He said a wrong decision had been made to continue the work and even if a jury had not convicted Byrne and Molloy, they had to live with the fact of Mr Kelly's death. The balance in these matters had to come down always on the side of the safety of the workers "and in this case it didn't".

Judge Teevan said while the penalties had "to reflect the outrage felt by right-thinking people" at these crimes, the monetary penalties "don't reflect in any way a value being put on Mr Kelly's life".

Tom Murphy, Health and Safety Authority, told Paul Murray, prosecuting, that Mr Kelly was on the site for just his second time when killed, having worked there for the first time two days previously. He said there were two sets of 10,000-volt overhead power lines at the site but no safety measures such as bunting and "goalposts" as laid down in the ESB guidelines seemed to have been put in place, despite warnings by advisers retained by the companies, by an off-duty ESB employee and by a HSA inspector.

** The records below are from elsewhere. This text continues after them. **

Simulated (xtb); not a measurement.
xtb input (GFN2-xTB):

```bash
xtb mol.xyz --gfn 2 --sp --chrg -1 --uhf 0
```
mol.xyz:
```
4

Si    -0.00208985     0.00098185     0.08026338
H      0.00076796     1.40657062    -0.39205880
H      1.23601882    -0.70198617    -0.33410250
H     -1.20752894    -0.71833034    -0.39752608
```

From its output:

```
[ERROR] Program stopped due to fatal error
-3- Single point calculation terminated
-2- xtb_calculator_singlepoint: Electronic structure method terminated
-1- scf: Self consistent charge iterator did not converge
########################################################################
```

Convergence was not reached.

Mr Murphy agreed with Anthony Sammon SC, for Molloy, that he had recognised there was a danger but made the mistake of not making sure the work stopped entirely until the correct measures had been put in place.

When Hugo Hynes SC, for Byrne, told Seán Kelly, a brother of the deceased who was working with him when he was killed, that he had been instructed to offer his sincere sympathies, Mr Kelly replied: "This is after three years down the line."

Mr Kelly said: "When all this happened, only Brian and Tom Molloy came to me to help me." He said he was a shareholder and director with the Molloys of a company which did most of its work under contract for Kildownet and that a trust fund had been set up for the benefit of his dead brother's daughter.

Mr Hynes said Byrne offered €10,000 compensation to the deceased man's family and the judge directed that it be paid to the trust fund.